In chapter 4, you have learnt that the business organisations keep a record of their cash and bank transactions in a cash book. The cash book also serves the purpose of both the cash account and the bank account and shows the balance of both at the end of the period.

Once the cash book has been balanced, it is usual to check its details with the records of the firm’s bank transactions as recorded by the bank. To enable this check, the cashier needs to ensure that the cash book is completely up to date and a recent bank statement (or a bank passbook) has been obtained from the bank. A bank statement or a bank passbook is a copy of a bank account as shown by the bank records. This enable the bank customers to check their funds in the bank  regularly and update their own records oftransactions that have occurred. An illustrative bank passbook of a current account is shown in figure 5.1.

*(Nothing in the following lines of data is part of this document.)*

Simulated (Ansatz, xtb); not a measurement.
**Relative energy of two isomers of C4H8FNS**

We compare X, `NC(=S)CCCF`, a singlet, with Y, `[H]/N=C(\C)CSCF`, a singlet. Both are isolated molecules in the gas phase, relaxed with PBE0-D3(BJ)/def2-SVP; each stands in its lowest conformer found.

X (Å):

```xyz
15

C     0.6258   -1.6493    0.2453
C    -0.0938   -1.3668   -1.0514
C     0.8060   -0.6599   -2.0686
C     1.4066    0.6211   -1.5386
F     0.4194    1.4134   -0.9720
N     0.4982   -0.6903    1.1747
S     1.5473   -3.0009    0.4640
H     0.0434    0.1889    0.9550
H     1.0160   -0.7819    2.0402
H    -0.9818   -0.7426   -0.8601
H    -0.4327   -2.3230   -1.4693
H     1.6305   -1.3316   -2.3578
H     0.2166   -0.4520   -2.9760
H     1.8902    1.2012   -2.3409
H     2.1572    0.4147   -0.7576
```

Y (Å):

The amount of balance shown in the passbook or the bank statement must tally with the balance as shown in the cash book. But in practice, these are usually found to be different. Hence, we have to ascertain the causes for such difference. It will be observed that a bank statement/passbook shows all deposits in the credit column and withdrawals in the debit column. Thus, if deposits exceed withdrawals it shows a credit balance and if withdrawals exceed deposits it will show a debit balance (overdraft).

5.1 Need for Reconciliation

It is generally experienced that when a comparison is made between the bank balance as shown in the firm’s cash book, the two balances do not tally. Hence, we have to first ascertain the causes of difference thereof and then reflect them in a statement called Bank Reconciliation Statement to reconcile (tally) the two balances.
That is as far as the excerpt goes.